Did the Leinsters Flee At Chunuk Bair?
By Professor Jeff Kildea
Cover: Busy scene on beach at Gallipoli 1915. (The Illustrated History of the Great War)
In August 1915, the Allies attempted to break the stalemate at Gallipoli by a daring attack on the Sari Bair range above Anzac Cove, including the high point of Chunuk Bair. The attempt failed; and a few months later the Allies, admitting defeat, evacuated the peninsula. The action at Chunuk Bair mostly involved troops from New Zealand. But among the attacking forces were Irish battalions of the 10th (Irish) Division, including the 6th Battalion The Prince of Wales’s Leinster Regiment (Royal Canadians). New Zealand historian Christopher Pugsley, who described the battle in ‘Gallipoli: The New Zealand Story’ (Auckland 1984; 5th edition 2014), refers briefly to the Leinsters, claiming that at a critical time they fled in the face of a Turkish counterattack. But contemporary accounts tell a different story. In this centenary year of the Gallipoli campaign the record should be set straight.
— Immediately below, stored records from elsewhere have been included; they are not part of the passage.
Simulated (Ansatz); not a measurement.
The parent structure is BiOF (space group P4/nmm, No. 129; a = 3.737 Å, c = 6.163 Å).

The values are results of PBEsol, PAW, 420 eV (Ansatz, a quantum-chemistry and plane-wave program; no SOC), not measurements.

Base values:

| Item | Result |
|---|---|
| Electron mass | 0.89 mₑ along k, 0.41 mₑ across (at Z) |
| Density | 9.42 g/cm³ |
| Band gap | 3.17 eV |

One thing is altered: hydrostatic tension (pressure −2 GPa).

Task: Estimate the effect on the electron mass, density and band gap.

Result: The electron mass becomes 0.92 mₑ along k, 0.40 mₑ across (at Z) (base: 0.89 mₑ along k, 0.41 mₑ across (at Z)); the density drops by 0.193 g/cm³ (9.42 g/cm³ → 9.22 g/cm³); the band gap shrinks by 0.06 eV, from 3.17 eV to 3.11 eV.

In the early hours of 8 August 1915, New Zealanders of the Wellington Battalion seized the summit of Chunuk Bair. But theirs was a feeble foothold, for the Turks began to pour a withering fire onto the position and onto Rhododendron Ridge, a spur running from the crest towards the Aegean Sea. The companies of the Wellington Battalion clinging to the summit were soon wiped out, leaving their support companies holding a trench just below the crest.
For a day and a half the New Zealanders held on until they were relieved by two English battalions on the night of 9-10 August. The next morning the Turks counterattacked in force, sweeping the Englishmen off the summit and rushing down Rhododendron Ridge scattering all before them into the gullies and ravines. The Leinsters, who were part of the 29th Brigade, 10th (Irish) Division, had been brought up in reserve during the night of 9 August. According to Pugsley, in the early hours of 10 August, the Leinsters relieved the Auckland Battalion at the Pinnacle, a feature on Rhododendron Ridge. The Pinnacle was marked by a line of shallow trenches two hundred metres in front of another feature called the Apex, which was the location of the New Zealand Brigade headquarters.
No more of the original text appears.